A hillbilly female has to decide if she would save her brother or her boyfriend. She chose both because her brother is her boyfriend.
Deciding Jokes
I decided to visit Saudi Arabia with my girlfriend.
She and I learned they celebrate Pride month by throwing stones.
I bought my spoiled brother a trampoline for his birthday, but he decided to sit in his wheelchair like a little bitch.
Chuck Norris decided to sell his urine as an energy drink, which you now know as Red Bull.
On a hot summer's day, a famous celebrity tweeted, "It is a beautiful day, and I'm deciding which kid to have fun with today." To which the local priest replied, "I too am deciding which of your kids to have fun with today."
A man gets on a bus and ends up sitting next to a very attractive nun. Enamored with her, he asks if he can have sex with her. Naturally, she says no and gets off the bus. The man goes to the bus driver and asks him if he knows of a way for him to have sex with the nun.
"Well," says the bus driver, "every night at 8 o'clock, she goes to the cemetery to pray. If you dress up as God, I'm sure you could convince her to have sex with you."
The man decides to try it, and dresses up in his best God costume. At eight, he sees the nun and appears before her.
"Oh, God!" she exclaims. "Take me with you!" The man tells the nun that she must first have sex with him to prove her loyalty. The nun says yes, but tells him she prefers anal sex. Before you know it, they're getting down to it, having nasty, grunty, loud sex. After it's over, the man pulls off his God disguise.
"Ha, ha! I'm the man from the bus!"
"Ha, ha!" says the nun, removing her costume. "I'm the bus driver!"
Two drunk men spot a pig on some old farmer's land.
And they were real hungry (or so they said), and they both decided to take the pig with them into their car and eat it somewhere.
And so they did, and the farmer came out with a gun while they hurriedly drove off, and the farmer said, "Well goddammit, if it was a pig they wanted, why didn't they just take my wife?"
Why did Sally get a black eye? Because she decided to play football.
Four cows went to the county fair. They saw a sign that said that next year animals can enter a singing contest. They decided that they would enter next year. So they called their group the "4 Cs Quartet" since their names were Clementine, Candy, Cookie, and Columbine.
They discovered how they could win. After a discussion, they decided to eat as much corn as possible, so they would sing in perfect 4 part hominy.
Why did the teddy bear decide not to eat the turkey?
Because he was too stuffed.
Chuck Norris hasn’t decided yet when Jimmy Hoffa can come out.
How come when women decide to kill their unborn baby it's a "choice"? But when I decide to drive my car into a playground full of children it's called "murder."
Suicide gives you security for the future.
Decide the day of suicide and live with full joy till that day, and you can choose to postpone it.
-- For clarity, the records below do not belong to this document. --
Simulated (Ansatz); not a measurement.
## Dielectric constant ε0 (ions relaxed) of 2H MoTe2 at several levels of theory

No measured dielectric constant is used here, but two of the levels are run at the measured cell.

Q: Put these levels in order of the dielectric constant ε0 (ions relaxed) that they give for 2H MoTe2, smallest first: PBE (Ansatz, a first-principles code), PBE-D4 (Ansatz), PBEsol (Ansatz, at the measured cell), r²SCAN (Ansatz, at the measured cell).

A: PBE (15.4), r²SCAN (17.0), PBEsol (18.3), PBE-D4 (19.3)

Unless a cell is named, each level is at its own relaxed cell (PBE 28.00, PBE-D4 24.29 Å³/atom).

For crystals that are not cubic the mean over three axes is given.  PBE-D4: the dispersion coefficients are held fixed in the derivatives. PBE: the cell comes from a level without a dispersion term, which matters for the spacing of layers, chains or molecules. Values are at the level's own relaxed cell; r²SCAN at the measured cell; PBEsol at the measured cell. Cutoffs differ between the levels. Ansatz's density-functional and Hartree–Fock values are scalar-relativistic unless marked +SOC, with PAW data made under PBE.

Three doctors go into a room to get rid of a dead guy's body. They notice when they walk over that he has a boner. The first doctor decides, "Why not fuck him? He still has a boner left in him." The second says, "Well, he's dead, and I am a virgin." The third one says, "I can't, I'm on my period," and then says, "Okay, why not? He's already dead. It's not like he doesn't smell bad." After all that, they go to walk out, and the guy pops up and says, "Thanks for saving my life, pumping blood back into my body..."
So, two cats, one English (named "One Two Three Cat") and one French (named "Un Deux Trois Cat"), are walking through a forest and come across a river. To have a little fun, they decide to have a race across the river.
One Two Three Cat swam across, and when he finished the race, he looked behind him. "Un Deux Trois Cat" was nowhere to be seen. So "One Two Three Cat" figured that "Un Deux Trois Cat" sank.
One weekend some distant family members that I hadn't met before came over. My cousins (who I also hadn't met before) were fighting, so I decided to separate them and place them in opposite corners of the room (thinking it would help).
My mom took me to an empty room with tears in her eyes and told me they both ended up dying.
Well, SO-RRY, but I didn't know they were conjoined twins.
Some people decide to start a blog.
Others decide to start a blog.
You know what my sink started?
A clog.
Three scientists are doing an experiment. They are trying to find out what happens when you stick a cork in an elephant's ass.
In the lab, they each look at each other and decide that they should hire a monkey to do it. The monkey sticks the cork up the elephant's ass, and the scientists wait three weeks.
The monkey pulls out the cork, and all three scientists go back and discuss what they saw.
The first one, standing one mile away, says all he could see was a wave of brown, then it all went black. The second, standing two miles away, said the same. The third, who was standing three miles away, said all he could see was the other two get consumed by a massive cloud of brown.
I like plants, but then I decided to turn over a new leaf and branch out.
I went to the shooting range the other day. After a while, I realized I was the only one there. So, I decided to go home and saw on the news that there was a mass school shooting and there were reporters on the scene. Man, I knew I should have stayed around a little longer.